The Giver insists that memories and strong emotions will overwhelm the community because its residents are not equipped to deal with these things. In his view, being "overwhelmed" (144) can lead to chaos. It can lead to violence as well, as when large numbers of people are overwhelmed by hunger. The community’s emphasis on order and control seems to be a way to prevent people from becoming overwhelmed by the demands of daily life. Every person has a specific job to do and a set of rules to follow. Making expectations and responsibilities clear is a way to prevent people from feeling that they can’t handle it all.
The Receiver position also exists to keep the community from feeling burdened by painful memories and emotions: “They selected me—and you—to lift that burden from themselves” (113). In insisting that the Receiver bear this unwieldy "burden," the community makes it more likely that this person will crack under pressure. This is a reason the Committee of Elders looks for personality traits such as calmness in future Receivers. It’s likely that Receiver is deemed the most honorable position as a way of keeping people from leaving it—or leaving the community entirely. In other words, the emotional load of the role is so heavy that the community must provide motivation for someone to keep carrying it.
From the moment Jonas hears that becoming Receiver involves being alone and apart, he is concerned. He worries about losing his friends and feeling lonelier than he can tolerate. The job and its training involve a high degree of isolation, and he spends most of his after-school hours with the Giver. Jonas doesn’t feel lonely when he’s spending time with the Giver. However, he knows he will when the training ends, when he must spend hour after hour on his own, experiencing other people’s memories.
Other aspects of the Receiver job are isolating as well. As Receiver, Jonas may not discuss the details of the role with anyone other than an outgoing or incoming Receiver. This means he can’t talk about almost everything he does every day, which makes it difficult to have a spouse or children. He cannot show his books to others because they are “forbidden to citizens” (102)other than himself. Almost no one in the community understands what the Receiver is going through since they cannot feel emotions fully, barely experience pain, and do not relive the memories of the entire world. The Receiver is physically alone much of the time and emotionally and spiritually alone nearly all of the time. This is why the Giver thinks loneliness, not pain, is the worst aspect of the position.

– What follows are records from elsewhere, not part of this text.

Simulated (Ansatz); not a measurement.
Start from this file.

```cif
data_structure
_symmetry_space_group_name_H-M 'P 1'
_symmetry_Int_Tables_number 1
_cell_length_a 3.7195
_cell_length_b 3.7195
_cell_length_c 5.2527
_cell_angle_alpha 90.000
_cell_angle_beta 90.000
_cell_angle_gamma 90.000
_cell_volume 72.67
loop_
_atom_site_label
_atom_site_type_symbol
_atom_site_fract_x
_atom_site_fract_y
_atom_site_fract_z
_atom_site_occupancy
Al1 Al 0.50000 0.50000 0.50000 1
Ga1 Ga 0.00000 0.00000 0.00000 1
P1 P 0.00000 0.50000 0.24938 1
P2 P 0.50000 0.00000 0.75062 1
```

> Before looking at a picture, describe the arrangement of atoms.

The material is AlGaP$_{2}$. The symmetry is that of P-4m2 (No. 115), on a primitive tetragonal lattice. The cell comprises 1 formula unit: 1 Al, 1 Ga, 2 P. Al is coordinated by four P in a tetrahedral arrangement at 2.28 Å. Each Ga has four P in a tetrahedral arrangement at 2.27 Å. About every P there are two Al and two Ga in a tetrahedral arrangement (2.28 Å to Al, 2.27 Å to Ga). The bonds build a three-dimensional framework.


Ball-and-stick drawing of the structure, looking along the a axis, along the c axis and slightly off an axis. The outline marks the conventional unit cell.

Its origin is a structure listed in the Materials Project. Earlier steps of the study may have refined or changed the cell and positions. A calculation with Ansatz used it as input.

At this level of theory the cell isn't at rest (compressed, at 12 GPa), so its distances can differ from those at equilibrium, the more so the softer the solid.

Events such as the Ceremony of Twelve indicate that a child is moving toward adulthood. Jonas feels ambivalence about this transition. He loves to play and spend time with his friends, and he doesn’t want to sacrifice these things simply because he’s a year older. He worries that his friendships will disintegrate when he begins his training and they receive theirs. After beginning his training, he feels these relationships “slipping away” (135)when a war game emphasizes some important differences between how he and his friends understand the world.
In addition to bringing the responsibilities of a job, growing up in Jonas’s community means physically separating from one’s family. Jonas knows he won’t see his parents after he officially begins his Receiver duties and moves out of the family dwelling. He will be able to apply for a spouse and children once he’s an adult, and he will lose nearly all vestiges of his childhood life.
In Jonas’s community, assigning honor to a role is a way of making it more appealing, even if it involves painful or thankless work. Honor is also a way of maintaining social order and absolving other community members of the guilt they might feel for giving someone a miserable role to play. Although the elderly are placed in an institution where they lose touch with their former lives and most of the other community members, they are said to be honored citizens. Saying that a role has little honor might be a way of keeping too many people from clamoring for it, or so people who are suited for more challenging roles do not pursue it. Jonas’s mother tells Lily that there is “very little honor” (21)in the Birthmother assignment to discourage her from wanting it.
Because honor is linked to status, it’s something community members value and want to achieve. When a child receives a not-so-honorable job assignment, this reflects poorly on the parents and suggests that they have not succeeded in their child-rearing duties. Jonas’s parents are proud that he will assume the Receiver role, but they don’t seem to wonder how the role might affect Jonas. Instead, their main consideration seems to involve what the assignment says about their parenting skills.
And at the Ceremony of Twelve, the crowd cheers wildly when Jonas is selected to be the future Receiver, even though they probably don’t know what the role entails because they’re not privy to the details. They simply know it carries much honor, so they cheer to reflect this fact. In the end, Jonas sees honor for what it is in his society and decides he wants freedom more.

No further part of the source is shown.